Re: Weird behaviour with phrase queries

2011-01-26 Thread Jerome Renard
Hi Erick,

On Tue, Jan 25, 2011 at 1:38 PM, Erick Erickson erickerick...@gmail.comwrote:

 Frankly, this puzzles me. It *looks* like it should be OK. One warning, the
 analysis page sometimes is a bit misleading, so beware of that.

 But the output of your queries make it look like the query is parsing as
 you
 expect, which leaves the question of whether your index contains what
 you think it does. You might get a copy of Luke, which allows you to
 examine
 what's actually in your index instead of what you think is in there.
 Sometimes
 there are surprises here!


Bingo ! Some data were not in the index. Indexing them obviously fixed the
problem.


 I didn't mean to re-index your whole corpus, I was thinking that you could
 just index a few documents in a test index so you have something small to
 look at.

 Sorry I can't spot what's happening right away.
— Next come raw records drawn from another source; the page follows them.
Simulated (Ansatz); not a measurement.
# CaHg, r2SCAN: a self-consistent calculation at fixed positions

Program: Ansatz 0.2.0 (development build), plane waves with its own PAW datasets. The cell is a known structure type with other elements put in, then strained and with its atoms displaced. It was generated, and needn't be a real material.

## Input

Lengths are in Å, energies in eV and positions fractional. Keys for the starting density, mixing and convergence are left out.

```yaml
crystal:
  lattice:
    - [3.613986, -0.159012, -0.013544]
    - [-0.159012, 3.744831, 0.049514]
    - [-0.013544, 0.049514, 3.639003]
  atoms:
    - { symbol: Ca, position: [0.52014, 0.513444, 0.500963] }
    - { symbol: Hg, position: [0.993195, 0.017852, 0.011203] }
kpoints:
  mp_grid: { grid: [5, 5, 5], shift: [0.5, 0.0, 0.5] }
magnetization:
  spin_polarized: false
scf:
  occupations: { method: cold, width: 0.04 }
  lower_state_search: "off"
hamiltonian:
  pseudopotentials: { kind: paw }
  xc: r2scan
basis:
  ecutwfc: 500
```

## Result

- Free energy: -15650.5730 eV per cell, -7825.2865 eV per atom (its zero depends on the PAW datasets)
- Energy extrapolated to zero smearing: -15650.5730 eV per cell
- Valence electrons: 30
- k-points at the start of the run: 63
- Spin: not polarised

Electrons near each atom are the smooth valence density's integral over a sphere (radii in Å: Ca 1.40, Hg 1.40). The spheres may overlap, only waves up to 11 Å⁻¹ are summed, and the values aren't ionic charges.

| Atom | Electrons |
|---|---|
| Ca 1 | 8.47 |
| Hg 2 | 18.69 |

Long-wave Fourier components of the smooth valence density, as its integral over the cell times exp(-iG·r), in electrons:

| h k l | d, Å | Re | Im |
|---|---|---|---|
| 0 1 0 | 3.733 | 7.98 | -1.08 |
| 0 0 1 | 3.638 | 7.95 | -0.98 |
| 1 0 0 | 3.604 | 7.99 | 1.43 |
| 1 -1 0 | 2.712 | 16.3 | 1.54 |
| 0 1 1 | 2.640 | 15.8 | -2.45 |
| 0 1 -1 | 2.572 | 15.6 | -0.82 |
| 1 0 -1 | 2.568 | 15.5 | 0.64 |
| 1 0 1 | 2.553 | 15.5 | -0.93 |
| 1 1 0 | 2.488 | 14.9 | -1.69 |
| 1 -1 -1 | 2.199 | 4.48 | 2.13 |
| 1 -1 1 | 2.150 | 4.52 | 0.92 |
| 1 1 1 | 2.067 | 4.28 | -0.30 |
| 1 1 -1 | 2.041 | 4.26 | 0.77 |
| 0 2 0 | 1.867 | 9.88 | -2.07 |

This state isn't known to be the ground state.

No worries, thanks for your support :)

-- 
Jérôme


Re: Weird behaviour with phrase queries

2011-01-25 Thread Erick Erickson
Frankly, this puzzles me. It *looks* like it should be OK. One warning, the
analysis page sometimes is a bit misleading, so beware of that.

But the output of your queries make it look like the query is parsing as you
expect, which leaves the question of whether your index contains what
you think it does. You might get a copy of Luke, which allows you to examine
what's actually in your index instead of what you think is in there.
Sometimes
there are surprises here!

I didn't mean to re-index your whole corpus, I was thinking that you could
just index a few documents in a test index so you have something small to
look at.

Sorry I can't spot what's happening right away.

Good luck!
Erick

On Tue, Jan 25, 2011 at 2:45 AM, Jerome Renard jerome.ren...@gmail.comwrote:

 Erick,

 On Mon, Jan 24, 2011 at 9:57 PM, Erick Erickson 
 erickerick...@gmail.comwrote:

 Hmmm, I don't see any screen shots. Several things:
 1 If your stopword file has comments, I'm not sure what the effect would
 be.


 Ha, I thought comments were supported in stopwords.txt


 2 Something's not right here, or I'm being fooled again. Your withresults
 xml has this line:
 str name=parsedquery+DisjunctionMaxQuery((meta_text:ecol d
 ingenieur)~0.01) ()/str
 and your noresults has this line:
 str name=parsedquery+DisjunctionMaxQuery((meta_text:academi
 charpenti)~0.01) DisjunctionMaxQuery((meta_text:academi
 charpenti~100)~0.01)/str

 the empty () in the first one often means you're NOT going to your
 configured dismax parser in solrconfig.xml. Yet that doesn't square with
 your custom qt, so I'm puzzled.

 Could we see your raw query string on the way in? It's almost as if you
 defined qt in one and defType in the other, which are not equivalent.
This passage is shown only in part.